The network wasn’t “down,” but it was no longer mine. I was looking at a Man-in-the-Middle (MITM)–style setup where RF quirks and legacy wireless behavior nudged clients away from my clean APs and onto a Cisco-controlled pipe.
The Response: The 16GB Panini
I didn’t argue. I didn’t unplug his hardware. I simply built a better reality. I deployed a High-Availability DNS Cluster as the ultimate Upstream Authority—essentially a 16GB Panini that pressed the network layers together so tightly that unauthorized traffic had nowhere to leak.
- Primary Node: Raspberry Pi 5 (8GB) – The Logic Engine.
- Secondary Node: Raspberry Pi 4 (8GB) – The Failover Muscle.
- The Shield: Technitium DNS running DNS-over-TLS (DoT).
By positioning this cluster closer to the gateway, I sealed the bridge. The Cisco hardware is still there, but every bit of data it tries to resolve now passes through my filtered, encrypted, and “heat-pressed” authority.
All changes were confined to infrastructure I was explicitly responsible for; no third-party systems were modified or disabled.
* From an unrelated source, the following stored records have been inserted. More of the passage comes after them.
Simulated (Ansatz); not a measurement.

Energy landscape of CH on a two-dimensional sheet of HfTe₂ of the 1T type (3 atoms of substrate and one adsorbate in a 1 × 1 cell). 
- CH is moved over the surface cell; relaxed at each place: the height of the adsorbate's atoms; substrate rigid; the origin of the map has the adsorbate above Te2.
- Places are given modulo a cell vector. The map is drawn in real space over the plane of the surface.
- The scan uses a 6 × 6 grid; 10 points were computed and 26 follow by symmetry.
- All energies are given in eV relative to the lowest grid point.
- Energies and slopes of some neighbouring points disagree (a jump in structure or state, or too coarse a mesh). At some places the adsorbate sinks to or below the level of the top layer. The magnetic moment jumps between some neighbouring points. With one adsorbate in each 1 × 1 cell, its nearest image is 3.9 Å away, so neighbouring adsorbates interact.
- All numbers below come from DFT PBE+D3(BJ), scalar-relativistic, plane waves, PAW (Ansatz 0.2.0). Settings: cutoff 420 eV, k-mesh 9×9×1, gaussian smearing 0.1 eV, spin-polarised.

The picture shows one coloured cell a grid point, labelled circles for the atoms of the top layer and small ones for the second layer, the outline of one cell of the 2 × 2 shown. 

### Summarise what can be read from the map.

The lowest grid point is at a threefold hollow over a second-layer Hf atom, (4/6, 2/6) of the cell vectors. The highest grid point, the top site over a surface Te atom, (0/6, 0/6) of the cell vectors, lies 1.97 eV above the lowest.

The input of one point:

The Data: 24 Hours in the Trenches
The logs from the first day confirm exactly why this was necessary. While the users enjoy a seamless connection, the “Panini” has been surgically removing the noise.
1. The Telemetry Blackhole (Primary Node)
The Primary Pi 5 has become a graveyard for invasive metadata. In just 24 hours, it silenced thousands of “phone home” attempts that the legacy gear was happy to ignore:
| Target Domain | Hits (Blocked) | Narrative |
|---|---|---|
self.events.data.microsoft.com | 19,033 | OS-level telemetry effectively blackholed. |
teams.events.data.microsoft.com | 4,679 | Constant data-slurping from background apps. |
analytics.apis.mcafee.com | 636 | The “Security” software’s own telemetry silenced. |
safebrowsing.charter-prod.hosted.cujo.io | 164 | ISP-level (Spectrum/Cujo) metadata tracking stopped. |
2. The Self-Healing Heartbeat (Secondary Node)
The setup isn’t just a filter; it’s a resilient cluster. After a brief SSL “identity crisis” (security so tight the nodes almost rejected each other), the cluster synced overnight.
| Top Domain (Secondary) | Hits | Status |
|---|---|---|
api.internal.business.dev | 541 | Operational (The Business) |
cluster-catalog.dns-cluster.node.lan | 136 | Synchronized (The Cluster) |
The Verdict: Authority via Performance
The beauty of the “Panini” is its invisibility. The contractor sees green lights on his Cisco dashboard. The users see sub-1ms DNS response times. The AV is still running, and the internet is “fast.”
But the reality has shifted. I’ve effectively neutralized the invasive aspects of the legacy hardware by reclaiming Layer 7 authority. I didn’t have to win a shouting match; I just provided a version of the internet that was faster, cleaner, and more authoritative than the competing authority.
Postscript: Most infrastructure conflicts aren’t won by pulling cables. They are won by being more correct than any competing system. The 16GB Panini is now the Source of Truth.
Also, yes, I’m Batman—the hero this network didn’t ask for, but the one who actually knows how to configure a /23 bridge.